Today, many of us will gather with family and friends for the traditional Thanksgiving feast. We'll eat, drink, watch football and count our blessings. This is typically a day for gratitude, and at Beautiful Day gratitude is certainly on our minds. We have much to be thankful for. This year, as many resettlement agencies closed their doors, we decided to respond to declining national support for refugees by growing even stronger. And we are grateful for our many successes.
Our gratitude list is long, but here are three that stand out: First, we are grateful for our successful sales/marketing efforts. This year, we focused on expanding our retail presence throughout Rhode Island and our customers can now purchase our products in stores across the state. Plus, we have hundreds of new followers on Facebook and Twitter and the numbers are growing daily.
Second we are grateful to Bolt Coffee. Thanks to them, we have added coffee to our product line and you can now enjoy a nice cup of joe with your morning granola. Bottoms up!
Finally, we are grateful to you for your continued support. Because of you, we can continue to provide the services that will enable many refugee families in Rhode Island to enjoy Thanksgiving dinner tomorrow in a place they can truly call home. We are grateful.
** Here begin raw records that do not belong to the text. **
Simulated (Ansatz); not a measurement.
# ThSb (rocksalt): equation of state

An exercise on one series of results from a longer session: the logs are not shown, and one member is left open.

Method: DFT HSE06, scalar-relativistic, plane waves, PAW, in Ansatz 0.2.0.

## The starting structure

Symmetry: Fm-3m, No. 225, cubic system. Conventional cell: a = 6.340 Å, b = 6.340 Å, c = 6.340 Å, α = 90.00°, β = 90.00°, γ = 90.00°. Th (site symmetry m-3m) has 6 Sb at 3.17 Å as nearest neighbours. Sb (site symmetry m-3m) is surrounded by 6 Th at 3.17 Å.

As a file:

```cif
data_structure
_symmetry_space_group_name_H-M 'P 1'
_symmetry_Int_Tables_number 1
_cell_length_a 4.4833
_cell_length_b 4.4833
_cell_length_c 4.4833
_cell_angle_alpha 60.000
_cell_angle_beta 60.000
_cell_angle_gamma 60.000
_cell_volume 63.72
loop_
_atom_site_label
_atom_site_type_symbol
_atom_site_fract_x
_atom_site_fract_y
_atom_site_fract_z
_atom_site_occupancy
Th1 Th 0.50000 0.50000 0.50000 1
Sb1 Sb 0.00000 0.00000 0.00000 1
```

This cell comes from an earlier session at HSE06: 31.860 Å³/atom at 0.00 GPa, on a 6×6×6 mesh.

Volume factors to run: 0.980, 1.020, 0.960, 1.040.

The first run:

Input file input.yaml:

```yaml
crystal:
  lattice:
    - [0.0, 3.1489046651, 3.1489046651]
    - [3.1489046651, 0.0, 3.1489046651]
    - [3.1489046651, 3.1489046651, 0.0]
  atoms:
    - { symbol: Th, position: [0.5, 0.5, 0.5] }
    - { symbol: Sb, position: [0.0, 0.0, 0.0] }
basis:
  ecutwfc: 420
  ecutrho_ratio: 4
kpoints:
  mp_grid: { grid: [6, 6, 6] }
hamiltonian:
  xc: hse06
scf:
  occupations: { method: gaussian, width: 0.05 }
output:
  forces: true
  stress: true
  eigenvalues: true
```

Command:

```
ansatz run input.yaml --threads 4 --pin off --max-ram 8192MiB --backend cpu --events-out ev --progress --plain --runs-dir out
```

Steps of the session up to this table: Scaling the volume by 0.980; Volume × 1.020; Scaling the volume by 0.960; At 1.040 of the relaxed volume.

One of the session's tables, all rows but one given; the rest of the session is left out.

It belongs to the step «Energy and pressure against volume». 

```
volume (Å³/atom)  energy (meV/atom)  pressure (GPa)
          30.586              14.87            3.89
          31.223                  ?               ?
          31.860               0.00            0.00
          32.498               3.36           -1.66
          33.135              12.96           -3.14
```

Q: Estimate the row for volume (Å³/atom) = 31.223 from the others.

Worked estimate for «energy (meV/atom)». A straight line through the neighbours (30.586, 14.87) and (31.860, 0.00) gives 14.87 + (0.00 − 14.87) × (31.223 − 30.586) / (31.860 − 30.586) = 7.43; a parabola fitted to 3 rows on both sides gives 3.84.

As we think about the meaning of Thanksgiving, we are reminded that we are commemorating a feast that began with the Pilgrims, our country’s first refugees. But what is less well-known is that the actual holiday was started by Abraham Lincoln in 1863 during the darkest days of the Civil War when our country was at its most divided. Lincoln recognized the power of gratitude to unite people because it reminds them of their common humanity. In his proclamation making Thanksgiving a national holiday, he wrote that the countless blessings that the country enjoyed, even in the darkest of times, needed to be “gratefully acknowledged as with one heart and one voice by the whole American people.”
We are living in a time when national divisions appear to be everywhere. Yet all of us want similar things: love, security, a roof over our heads, good things for our children. We really do speak with "one heart and one voice" when it comes to our most basic hopes and dreams. As Lincoln acknowledged, it is possible to find common ground around gratitude. As we celebrate this uplifting day, let’s make an effort to remember all that we have in common with our neighbors, especially our newest neighbors. From all of us at Beautiful day, Happy Thanksgiving to everyone.